Monday, July 11, 2011

Groupon taking legal action on deals aggregator?

Earlier this week, we received a legal notice from the CEO of Groupon Singapore (formerly known as Beeconomic), stating that Dealshelve is displaying their deals in an "unauthorized" manner and legal action will be taken upon us if we do not remove their deals by Wednesday this week.

This bring us to an interesting question. Do daily deal aggregators like Dealshelve and Yipit have the legal right to display information extracted from daily deal sites? It is a common practice for daily deal aggregator to state the provider, i.e. source site, for all the deals that are listed. When a visitor is interested in a particular deal, there is usually a "find out more" button that will lead the visitor directly to the deal page on the source site itself.

Information collected by daily deal aggregator is readily published by daily deal sites on the Internet for public viewing. Anyone should be free to read or even share these deals. In fact, it is widely accepted that the key to success for daily deal website is to be able to broadcast their deals to as many people as possible in the shortest possible time. Most deals usually require minimum amount of buyers before they become available so sites, i.e. daily deal aggregators, that promote the deals can certainly help! Daily deal site that restricts sharing and publicity of their deals is unlikely to reach broader audience than they would have otherwise and most probably they also can't provide cheaper deals for the lack of mass buyers.

If referring and sharing information from other sites is illegal, how should we view the search results from Google or Yahoo? Should they be removed as well? If restriction in sharing becomes a trend, what can we get from the Internet as a whole? One of our principles is to be able to serve our users with deals from as many daily deal sites as possible so that they get to choose the one that they like the most. In this view, we humbly hope Groupon Singapore will be able to reconsider their request and withdraw the legal action against Dealshelve.

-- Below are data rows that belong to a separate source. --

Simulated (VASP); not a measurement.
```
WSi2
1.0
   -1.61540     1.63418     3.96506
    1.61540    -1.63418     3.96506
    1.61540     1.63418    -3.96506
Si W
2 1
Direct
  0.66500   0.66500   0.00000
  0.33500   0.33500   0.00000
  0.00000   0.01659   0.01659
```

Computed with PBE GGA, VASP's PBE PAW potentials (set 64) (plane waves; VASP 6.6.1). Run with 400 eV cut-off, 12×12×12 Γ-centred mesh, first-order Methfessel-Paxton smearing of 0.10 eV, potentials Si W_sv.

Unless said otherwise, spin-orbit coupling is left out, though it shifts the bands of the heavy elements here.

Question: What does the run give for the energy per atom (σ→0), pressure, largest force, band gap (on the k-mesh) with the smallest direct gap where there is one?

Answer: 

See also views on this matter at other news sites:

6 comments:

  1. Groupon does have a valid case.

    Your comparison with Google does not hold any water. Google's search results drive traffic to actual owners' websites. On the contrary, Dealshelve has an intermediate page to display the details of each Groupon deal, which means users can browse through every Groupon deal without leaving Dealshelve's website. This is, in effect, hijacking web traffic to Groupon.

    See the picture yet?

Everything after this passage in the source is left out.